Egypt is working on a new model for future oil and natural gas production contracts in undeveloped areas to spur exploration and help become self-sufficient in energy, oil ministry and company officials said.
The most populous Arab nation is seeking to transform itself into a gas re-exporting hub on the doorstep of energy-hungry Europe, and the planned contract overhaul is part of a broader strategy to liberalize its energy industry. Italian firm Eni SpA’s discovery of the giant offshore Zohr gas field in 2015 reignited waning investor interest in Egypt’s oil and gas industry, the country’s biggest single source of foreign direct investment.
Under the new system, companies would bear the cost of exploration and production in return for a share of the output, and they would be free to sell to whomever they wish, said the officials, who asked not to be identified because the discussions are private. The production shares would differ from concession to concession, depending on the investment, the officials said. The oil ministry didn’t immediately respond to requests for comment.

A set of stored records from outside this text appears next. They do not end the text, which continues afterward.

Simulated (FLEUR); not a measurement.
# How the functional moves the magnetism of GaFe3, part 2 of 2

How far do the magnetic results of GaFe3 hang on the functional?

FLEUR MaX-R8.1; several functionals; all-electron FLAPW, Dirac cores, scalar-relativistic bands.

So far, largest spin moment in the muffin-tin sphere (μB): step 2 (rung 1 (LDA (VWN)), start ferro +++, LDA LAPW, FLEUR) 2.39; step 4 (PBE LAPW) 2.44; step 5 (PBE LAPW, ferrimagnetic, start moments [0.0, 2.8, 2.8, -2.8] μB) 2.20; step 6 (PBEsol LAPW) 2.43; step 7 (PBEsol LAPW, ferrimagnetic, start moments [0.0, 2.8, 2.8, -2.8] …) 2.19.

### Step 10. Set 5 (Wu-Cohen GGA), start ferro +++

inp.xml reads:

Egypt’s existing production-sharing agreements entitle investors to about a third of a project’s output to help cover exploration and production costs. The remaining output is split between the company and the government, which then has the right to buy the producer’s entire share at predetermined prices.
International oil companies have long complained that the existing contracts are too bureaucratic, and Egypt, which for years exported gas to neighboring countries, struggled before Zohr’s discovery to attract major new energy investments. Its production-sharing agreements drew greater scrutiny after the 2011 uprisings against former President Hosni Mubarak, when the country began to experience fuel shortages and power blackouts.